The text, agreed on by the ambassadors of the 27 EU countries on May 5 and seen by RFE/RL, represents the response to the European Commission’s communique on the Eastern Partnership that was presented in March. The document is expected to be published in the coming days.

The Eastern Partnership program was launched in 2009 and is meant to bring Armenia, Azerbaijan, Belarus, Georgia, Moldova, and Ukraine closer to the bloc without a clear offer of future membership.

Georgia, Moldova, and Ukraine have since inked Association Agreements with the EU, including free-trade deals, but some member states have been reluctant to openly discuss the issue of the eventual accession of these countries.

The European Council “recalls the 2017 Eastern Partnership Summit declaration which acknowledges the European aspirations and European choice of the Eastern partners concerned,” the final document agreed by the ambassadors reads.

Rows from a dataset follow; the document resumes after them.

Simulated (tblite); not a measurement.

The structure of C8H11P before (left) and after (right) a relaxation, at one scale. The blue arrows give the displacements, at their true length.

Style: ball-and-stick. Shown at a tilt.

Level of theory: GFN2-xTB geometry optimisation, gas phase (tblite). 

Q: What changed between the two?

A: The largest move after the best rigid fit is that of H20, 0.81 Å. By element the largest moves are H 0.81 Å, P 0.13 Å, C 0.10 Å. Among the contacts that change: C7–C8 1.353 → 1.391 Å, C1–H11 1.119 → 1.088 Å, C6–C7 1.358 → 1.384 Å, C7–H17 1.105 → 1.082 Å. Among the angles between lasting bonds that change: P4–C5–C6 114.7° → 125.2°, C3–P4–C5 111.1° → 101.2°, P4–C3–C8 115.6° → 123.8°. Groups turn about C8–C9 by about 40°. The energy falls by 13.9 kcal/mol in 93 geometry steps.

It also says that “continued alignment with the EU internal market and gradual economic integration” of eastern partner countries are “of key importance.”

The wording in the two sentences is very similar to the language used in previous EU documents.

Several officials had previously told RFE/RL that France, backed by some southern EU members, was insisting on putting in brackets the two phrases, meaning that unanimity has not yet been reached on the language.

Other parts of the document were slightly watered down.

For instance, in a phrase saying that the council “reaffirms the joint commitment to building a common area of shared democracy, prosperity, and stability,” the word “security” was omitted.